Understanding stocks to use ratio

Sep corn futures breached the $3.18 low from two years ago. This opens the door to test the magical $3 level, which has been unseen since 2009. Wheat traded well under $4 for the first time in 10 years. No one knows when the low will happen in corn. It could be like the summer run-up where the market may over-run to the low side before bouncing back up. The early harvest reports may have a big impact yet on market direction.



The trade is trying to determine final yields and will be relying on early harvest reports. Right now most trade estimates are between 171 and 173. Farmers are hoping for less than 170 to help drive prices higher.


Understanding stocks to usage ratio (Carryout/total demand)

Many people are discussing the high demand for U.S. corn as a possible rationale for increased prices. While this may happen, farmers also need to consider potential carryout levels, which will likely be the highest since 1988 this year. Often the stocks to use ratio considers both of these factors’ impact on prices.

Current carryout projection based upon the 175 USDA yield is 2.4 billion and 14.5 billion usage/demand = 16.6% stocks to use ratio.

Historically, the stocks to use ratio has not been this high since the ethanol mandate of 2007. Actually, the last time it was over 17% was 2005 when prices were $2 per bushel. It was between 13% and14% in 2008 and 2009 when prices went from $4 to $3. Last year and the year prior, it was around 12.5%. In 2012 (7.5%) and 1996 (4.9%) stock to use ratios were very low, and corn prices hit historical high levels. A 168 yield would make the stocks to use ratio around 12%, and may justify a rally back to $4, but I’m not sure that low of a yield is realistic based upon crop tours.

It could mean a yield of 175 brings $3 while 172 is $3.50 and 168 is $4. However, the final number will come on January 31 and accurate field yield estimates won’t be ready until mid-October. There is a lot of time for this market to continue sideways action. Personally, I think any bullish talk right now is built up on fundamentals that aren’t justified. The market may still trade lower. Lack of farmer selling may help prices from tanking a little, but the funds can still push this market lower.



Weather has been favorable for beans lately. Also, demand has been strong. If bean yields exceed USDA estimates and many in the trade feel that is very possible right now, the market will be saturated with heavy supply, which leads to a big carryout. If for some reason demand reduces later in the year because of a large South American crop, beans could implode on themselves.
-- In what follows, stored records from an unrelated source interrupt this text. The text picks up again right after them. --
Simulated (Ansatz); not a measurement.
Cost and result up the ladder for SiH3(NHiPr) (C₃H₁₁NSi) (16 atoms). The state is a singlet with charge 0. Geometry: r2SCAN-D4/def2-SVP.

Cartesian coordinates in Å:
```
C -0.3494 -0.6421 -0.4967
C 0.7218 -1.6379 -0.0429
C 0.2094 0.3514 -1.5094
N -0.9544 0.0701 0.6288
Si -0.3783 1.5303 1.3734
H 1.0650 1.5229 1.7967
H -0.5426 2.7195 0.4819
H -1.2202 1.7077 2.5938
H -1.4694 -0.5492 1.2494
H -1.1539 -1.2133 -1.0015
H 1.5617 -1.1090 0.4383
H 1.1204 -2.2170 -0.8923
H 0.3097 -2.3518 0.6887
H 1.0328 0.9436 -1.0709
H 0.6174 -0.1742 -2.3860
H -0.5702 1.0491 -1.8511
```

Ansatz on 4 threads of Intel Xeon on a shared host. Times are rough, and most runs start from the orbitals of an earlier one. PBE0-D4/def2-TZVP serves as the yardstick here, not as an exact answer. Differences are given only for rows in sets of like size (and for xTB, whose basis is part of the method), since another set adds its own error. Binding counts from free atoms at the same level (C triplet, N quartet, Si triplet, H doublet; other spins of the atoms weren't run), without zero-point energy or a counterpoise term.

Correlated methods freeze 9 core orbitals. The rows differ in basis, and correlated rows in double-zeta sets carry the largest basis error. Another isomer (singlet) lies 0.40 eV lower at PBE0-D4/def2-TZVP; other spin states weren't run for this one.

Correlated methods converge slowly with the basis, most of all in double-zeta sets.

Buying versus selling calls

In April I heard brokers recommending that farmers sell cash grain and buy Sep calls. At the time, buying a Sep call cost around 20 cents.

 Why do farmers buy calls? Most of the time farmers do it because they think prices will go higher. They don’t want to risk missing a potential high. It rarely makes sense to me. Farmers have substantial new crop they need to sell if there is a rally. Buying calls adds more risk to their operation and usually doesn’t bring the profits they think they will get. It’s a speculation trade.

Calls versus futures

Calls do not increase at the same rate as the futures market. In Feb the market was about $3.80. It hit $4.40 at its high in the summer (a 60 cent rally indicated by the red line). However, the value of the call only rallied 30 cents during that time. Then within three trading days the call lost all of its profit. I doubt many farmers who bought these calls sold them at the high (or even at a profit).

The problem is that many farmers don’t take into consideration the variations in movement between calls and futures when determining potential profits when buying calls. In this case, the call only moved 1 cent for every 2 cents the market increased. This meant the market would have had to rally over 40 cents from $3.80 to begin to make a profit on the call, after reaching $4.20.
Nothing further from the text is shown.